Heavy-handed gun laws and a culture disapproving of gun ownership put citizens in a vulnerable position during the door-to-door search for Boston Marathon bombing suspect Dzhokhar Tsarnaev last month, NRA Chief Executive Wayne LaPierre said on Saturday.

“How many Bostonians wished they had a gun two weeks ago?” LaPierre asked in a speech at the National Rifle Association’s annual convention in Houston.

“Residents were imprisoned behind the locked doors of their own home, a terrorist with bombs and guns just outside,” LaPierre said, referring to the police search in the Boston suburb of Watertown.

Reiterating a theme from earlier speakers, he said law-abiding gun owners were under attack through government moves to control gun ownership, despite the need for self-protection.

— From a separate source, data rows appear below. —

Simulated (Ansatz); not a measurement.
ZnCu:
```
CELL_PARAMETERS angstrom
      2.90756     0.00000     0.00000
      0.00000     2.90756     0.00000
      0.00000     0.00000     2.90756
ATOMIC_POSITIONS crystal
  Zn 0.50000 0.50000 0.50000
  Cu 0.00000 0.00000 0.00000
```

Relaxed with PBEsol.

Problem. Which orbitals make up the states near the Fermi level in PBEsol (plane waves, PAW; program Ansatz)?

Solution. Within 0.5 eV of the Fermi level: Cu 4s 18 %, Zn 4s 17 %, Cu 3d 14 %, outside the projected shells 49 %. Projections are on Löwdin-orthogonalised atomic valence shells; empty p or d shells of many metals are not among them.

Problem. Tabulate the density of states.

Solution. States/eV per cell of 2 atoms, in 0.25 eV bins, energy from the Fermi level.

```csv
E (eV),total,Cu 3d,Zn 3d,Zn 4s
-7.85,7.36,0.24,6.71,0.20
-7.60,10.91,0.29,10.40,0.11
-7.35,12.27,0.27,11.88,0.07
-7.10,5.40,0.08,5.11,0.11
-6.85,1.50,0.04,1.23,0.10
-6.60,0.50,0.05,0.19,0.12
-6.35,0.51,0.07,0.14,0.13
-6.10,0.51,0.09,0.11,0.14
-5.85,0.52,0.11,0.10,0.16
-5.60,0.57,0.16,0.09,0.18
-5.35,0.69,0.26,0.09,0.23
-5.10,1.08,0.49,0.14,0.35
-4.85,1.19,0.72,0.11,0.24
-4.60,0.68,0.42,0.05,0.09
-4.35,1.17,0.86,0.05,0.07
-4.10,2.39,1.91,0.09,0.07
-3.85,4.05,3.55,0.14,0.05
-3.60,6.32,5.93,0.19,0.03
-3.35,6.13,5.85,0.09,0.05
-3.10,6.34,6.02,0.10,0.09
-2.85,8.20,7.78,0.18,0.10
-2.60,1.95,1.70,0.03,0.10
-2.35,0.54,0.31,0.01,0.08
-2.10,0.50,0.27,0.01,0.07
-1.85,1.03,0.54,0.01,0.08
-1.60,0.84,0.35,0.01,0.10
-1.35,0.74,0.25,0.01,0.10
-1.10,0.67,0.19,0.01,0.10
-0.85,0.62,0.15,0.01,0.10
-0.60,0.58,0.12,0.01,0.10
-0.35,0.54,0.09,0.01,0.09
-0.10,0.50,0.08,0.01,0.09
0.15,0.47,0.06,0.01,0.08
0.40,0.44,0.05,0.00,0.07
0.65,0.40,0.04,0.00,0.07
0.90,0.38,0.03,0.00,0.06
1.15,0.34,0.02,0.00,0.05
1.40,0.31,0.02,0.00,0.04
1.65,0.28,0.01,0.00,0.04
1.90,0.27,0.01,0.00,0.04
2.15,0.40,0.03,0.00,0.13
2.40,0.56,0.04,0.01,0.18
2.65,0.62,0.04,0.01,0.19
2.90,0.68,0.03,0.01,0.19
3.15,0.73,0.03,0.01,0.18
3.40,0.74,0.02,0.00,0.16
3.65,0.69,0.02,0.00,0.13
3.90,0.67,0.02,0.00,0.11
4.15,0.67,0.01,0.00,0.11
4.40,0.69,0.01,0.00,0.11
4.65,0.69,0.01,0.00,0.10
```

“Lying in wait right now is a terrorist, a deranged school shooter, a kidnapper, a rapist, a murderer, waiting and planning and plotting in every community across our country, lying in wait right now,” LaPierre said.

“No amount of political schemes, congressional legislation, presidential commissions or media round tables will ever change that inevitable reality.”

The convention is the first national gathering of members since last year’s high-profile shooting sprees at a theater in Aurora, Colorado, and Sandy Hook Elementary School in Newtown, Connecticut.

It also comes less than a month after the U.S. Senate voted down a measure to expand background checks for gun buyers, a step favored by U.S. President Barack Obama and most Americans.

An online Reuters/Ipsos poll released in January showed that 86 percent of those surveyed favored expanded background checks of all gun buyers.

A CBS News/New York Times poll released on Wednesday showed that 88 percent support background checks for all gun buyers and that 59 percent are disappointed or angry about the Senate vote.

Several demonstrations in support of stricter gun control took place across the street from the convention center.

Speakers lambasted Obama, Vice President Joe Biden, U.S. Senator Dianne Feinstein and New York Mayor Michael Bloomberg, among others.

LaPierre announced that the NRA had reached 5 million members, increasing by 1 million since December after the Newtown shooting.

NRA First Vice President Jim Porter told members that the background-check proposal would have made criminals out of honest gun owners.

“Selling a gun to a good neighbor, just like you would do today, becomes a felony, and the government takes your guns,” he said.

Porter, who is expected to be voted in as the NRA’s next president by board members on Monday, highlighted the role of the rank-and-file in the fierce political battle over guns.

“That family, our family encompasses tens of millions of Americans. We are the vanguard of those citizens. The gun lobby – that’s you,” he said. “With our liberties at stake, we trump the billionaires, the media and the politicians every time.”

‘THAT’S A BABY’

On Friday and Saturday, a group gathered outside the center to read aloud the names of people who had died from gun violence in the United States since the Sandy Hook massacre in December.

Austin resident Heather Ross said on Saturday morning that she had been there since 7 a.m. on Friday.

“It’s really intense to read these names because a few of them on there are zero or 1 years old, and that’s hard. That’s a baby,” Ross said.

“Then when you read one that’s your age, or your sibling’s age, or you read all the names (of people who died) on your mother’s birthday – that’s very impactful and you go through it a little bit slower.”

A group called Moms Demand Action for Gun Sense in America gathered signatures and messages on large signs set to be delivered to U.S. Senators Ted Cruz and John Cornyn of Texas.

They held a photo session on Saturday with some former Harlem Globetrotters and former NBA players and broadcaster Steve “Snapper” Jones to bring attention to children who were shot and killed.

Another group, Texans for Smart Gun Regulation, organized a protest in front of the convention center Saturday afternoon.

Occupy the NRA, organized by Aaron Black, an unofficial spokesman for last year’s Occupy Wall Street protesters, held a news conference on Saturday morning to “say yes to guns and no to the NRA.”

“I’m tired of watching our democracy being hijacked by these guys,” Black said. “It’s time for people to stand in front of this issue and not just send email petitions around.”

NRA organizers expected 70,000 people at the three-day convention, which ends on Sunday. Saturday’s events also included a sold-out “Stand Up and Fight Rally” featuring conservative TV and radio personality Glenn Beck.